During tube expanding, elements or segments 2 slide on the respective surfaces 11, whereby the gap 14 between any two of them varies uniformly in width; when the segments 2 are in their forwardmost position, that gap is reduced to zero. Thus, when the segments 2 have been advanced to the point that the edges 7 of adjacent segments abut, the segments cannot be moved further. This then is for all practical purposes also the end of guide element 3, whose width has been reduced from a (in FIG. 2) to a-d. This particular example is only one possibility of practicing the invention. It may well be advisable to have two such guide elements of the type shown as 3 arranged along the same set of edges 13 whereby a smaller (narrower) one is disposed near the narrow end of the pyramid, with a narrower groove 5 and being held by the wider guide element which, in turn, is secured by a bar 9 or otherwise as outlined above.

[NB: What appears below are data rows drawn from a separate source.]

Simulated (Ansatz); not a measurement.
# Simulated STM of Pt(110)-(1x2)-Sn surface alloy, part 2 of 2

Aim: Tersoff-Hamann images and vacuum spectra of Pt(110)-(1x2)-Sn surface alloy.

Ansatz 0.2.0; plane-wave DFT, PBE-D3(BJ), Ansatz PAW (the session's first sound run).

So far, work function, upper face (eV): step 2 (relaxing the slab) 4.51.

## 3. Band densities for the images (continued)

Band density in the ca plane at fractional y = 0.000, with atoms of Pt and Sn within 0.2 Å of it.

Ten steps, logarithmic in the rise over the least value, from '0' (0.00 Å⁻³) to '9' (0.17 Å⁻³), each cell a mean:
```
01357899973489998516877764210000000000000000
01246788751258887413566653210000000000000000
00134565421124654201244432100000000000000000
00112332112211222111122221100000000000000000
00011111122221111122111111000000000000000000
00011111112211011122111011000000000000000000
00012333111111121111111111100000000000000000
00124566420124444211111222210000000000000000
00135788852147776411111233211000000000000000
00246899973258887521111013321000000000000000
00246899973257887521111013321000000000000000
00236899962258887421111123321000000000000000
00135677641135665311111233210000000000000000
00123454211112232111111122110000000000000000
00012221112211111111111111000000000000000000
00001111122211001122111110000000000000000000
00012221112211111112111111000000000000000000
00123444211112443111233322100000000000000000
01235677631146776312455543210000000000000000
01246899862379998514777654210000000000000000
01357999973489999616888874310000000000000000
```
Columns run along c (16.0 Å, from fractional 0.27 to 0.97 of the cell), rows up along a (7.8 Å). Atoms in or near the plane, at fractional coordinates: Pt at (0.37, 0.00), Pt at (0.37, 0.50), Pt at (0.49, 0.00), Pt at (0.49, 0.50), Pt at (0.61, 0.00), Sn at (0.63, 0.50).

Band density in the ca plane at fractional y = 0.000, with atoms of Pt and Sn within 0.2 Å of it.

The particular expander has additional advantages. For example, the profils of the guide elements 3 is of such configuration that it is easier to be made than the guide elements in the above-identified German patent. Due to obliqueness of the two support surfaces in the latter patent, the workpiece is difficult to clamp for working. Except for a bevel, all surfaces of the foot 8 are at right angles and extend parallelly in pairs. The same is true with regard to the upper portion of guide element 3, except for the oblique disposition of the rail portion 3a whose surfaces, particularly 3b and 3c, must have narrow tolerances, but they are rather easy to work on to their particular orientation. The guide elements 3 may have parallel surfaces which feature is quite advantageous in connection with clamping and measuring on the machine tool.
The invention is not limited to the embodiments described above but all changes and modifications thereof not constituting departures from the spirit and scope of the invention are intended to be included.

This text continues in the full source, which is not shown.